Every task you take
my text editor
Every meeting you make
Every keyboard you break
Every note you take
I’ll be storing it for you
Well that was fun! And indeed: a big portion of my professional daily business is taking place in a text editor taking notes and scribbling ideas and thoughts.
I’ve tried many things but the only way that resonated with me was taking notes in Markdown in a text editor that supports markdown. Currently that editor is Atom.io. Mainly because it is not in the way and quite portable. Runs on Linux, Windows, MacOS.
This way – I just took a count – I noted down 364.416 words in the last 1.5 years on my current job (equals to about 46 hours of average speed reading…).
Along side those simple text notes and bullet lists I am doing very simple tables as well as ASCII scribbles in Markdown as well. With the right tools it’s extremely easy and much faster than booting up the Powerpoint or worse.
When you have all in Markdown you then can freely stylesheet away and convert to handy PDF files as well. All even with embedded images if you so desire.
But even if you sit on that treasure trove of Markdown there comes the time when you wish you could convert your scribbles to graphics. Even if it is for the sole reason to not have to draw it again for that fancy Powerpoint slide deck.

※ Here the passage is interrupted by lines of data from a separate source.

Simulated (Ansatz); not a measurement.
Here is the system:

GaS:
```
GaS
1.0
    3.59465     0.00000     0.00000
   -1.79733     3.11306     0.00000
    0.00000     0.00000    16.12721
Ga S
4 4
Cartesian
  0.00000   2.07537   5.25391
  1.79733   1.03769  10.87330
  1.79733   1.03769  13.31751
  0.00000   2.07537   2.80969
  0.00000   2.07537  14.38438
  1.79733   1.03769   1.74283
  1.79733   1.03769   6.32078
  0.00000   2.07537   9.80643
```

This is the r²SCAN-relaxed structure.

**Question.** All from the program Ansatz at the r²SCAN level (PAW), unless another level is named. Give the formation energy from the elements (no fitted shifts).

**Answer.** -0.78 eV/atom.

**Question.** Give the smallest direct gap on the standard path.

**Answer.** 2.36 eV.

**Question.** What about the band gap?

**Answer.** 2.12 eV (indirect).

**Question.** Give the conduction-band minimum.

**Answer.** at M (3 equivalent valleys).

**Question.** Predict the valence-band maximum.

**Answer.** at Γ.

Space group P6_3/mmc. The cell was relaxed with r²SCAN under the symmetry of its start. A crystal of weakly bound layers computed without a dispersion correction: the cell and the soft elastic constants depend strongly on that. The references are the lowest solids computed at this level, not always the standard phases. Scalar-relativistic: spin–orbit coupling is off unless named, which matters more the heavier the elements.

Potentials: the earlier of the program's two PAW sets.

You’ve got multiple options to accomplish this:
svgbob is at first a command line tool that got a recent level-up with a proper web-frontend:
When given Markdown it creates graphics. In the picture above the input is on the left and the svgbob output on the right (as SVG).
Markdeep is the alternative. Which of both work for your case depends on that specific case. Knowing and using both properly is the best way.